Do Stronger Players Play More Accurately? I Analyzed 35,000 Games to Find Out

Nice post, thank you @lucb3 One little note : Lichess does not use ELO, it uses Glicko-2. You can read more about Lichess and Glicko-2 here : lichess.org/page/rating-systems

An interesting part from that page :

"Why don't they all use the same rating system?

Because the first rating system historically used, Elo, is pretty bad. Glicko-1, then Glicko-2, made considerable improvements, and offer greater accuracy. Even if everyone would use the same rating system, ratings would still not be comparable across different pools of players, so there's no need for chess servers to pay the cost of legacy forever, and they moved on to superior systems."

lucb3

Hey @achja ,

Thanks so much for your message and for the helpful clarification! You’re absolutely right—there’s a big difference between Elo and Glicko‐2. In everyday chat everyone still says “Elo” when they mean their Lichess rating, and if I’d written “correlation between Glicko‐2 and precision,” I’d have lost half my readers. I’ll add a little note at the end of the article to point this out. Thanks again!

achja

That explanation makes sense. And thank you for adding a little note @lucb3

mkubecek

1. You don't provide an exact definition of "precision"; is it the same as "accuracy" as shown by lichess or is it calculated in a different (even if likely similar) way?

2. The weakest point I see is that you present only the resulting relation between rating and precision but no measure of reliability of those results. In my experience, accuracy tends to vary a lot not only between different games of the same player but also between players of the same rating level, depending on their playing style. E.g. the lichess accuracy (not sure if it's the same as what you call "precission", see above) tends to harshly penalize risky and sharp tactical play and favors slow and risk free style; it also penalizes big mistakes harshly and is much more tolerant to getting outplayed slowly in small steps. Therefore I would expect the precision to vary a lot among players of the same rating level - but unfortunately you only present the mean (?) value without any information about at least the mean deviation or the actual distribution of precisions.

lucb3 edited

Thank you very much @mkubecek for taking the time to read the article — I really appreciate it and hope you enjoyed it.

1.Regarding your first point: yes, the term "precision" refers to the same percentage shown in Lichess’s post-game analysis. It measures how closely a player’s moves align with the best choices suggested by Stockfish. So, to clarify, it's exactly the same accuracy metric used by Lichess, derived directly from the engine’s evaluation.

2.You raise a very valid concern. Individual precision can indeed vary a lot — not only between games, but also among players with the same rating, especially depending on playing style. Tactical, risky, or sharp play is often penalized more by the engine than solid, risk-averse styles, which tend to result in higher precision scores.

That said, the goal of the article isn’t to evaluate individuals. Of course, it would be wrong to say, “I played like a 2200 because I had 92% precision in this one game.” But when we aggregate data across tens of thousands of games, a clear trend emerges: the higher the Elo, the more "engine-like" the average play becomes.

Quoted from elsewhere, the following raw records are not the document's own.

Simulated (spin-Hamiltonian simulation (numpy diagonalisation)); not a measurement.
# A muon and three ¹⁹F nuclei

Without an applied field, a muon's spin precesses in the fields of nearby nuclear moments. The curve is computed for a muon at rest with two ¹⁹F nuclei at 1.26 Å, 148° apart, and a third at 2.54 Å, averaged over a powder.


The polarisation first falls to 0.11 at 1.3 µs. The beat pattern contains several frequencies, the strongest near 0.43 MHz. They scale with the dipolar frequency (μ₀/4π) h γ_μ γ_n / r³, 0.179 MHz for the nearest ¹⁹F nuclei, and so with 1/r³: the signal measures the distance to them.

In other words, the study suggests that, on average, stronger players make fewer sharp or speculative moves, and instead play in a way that more closely resembles the computer’s recommendations. It’s not that sharp, creative play can’t succeed — of course it can — but it becomes less common as rating increases. The overall strategy that seems to correlate most with improvement is, simply put, to play more accurately.

As for variance or distribution of precision within each rating group — you're absolutely right, that would be a valuable dimension to explore in a follow-up analysis. But for this study, I wanted to keep the focus on the overall trend, which I think already gives us an interesting insight into how playing style evolves with rating.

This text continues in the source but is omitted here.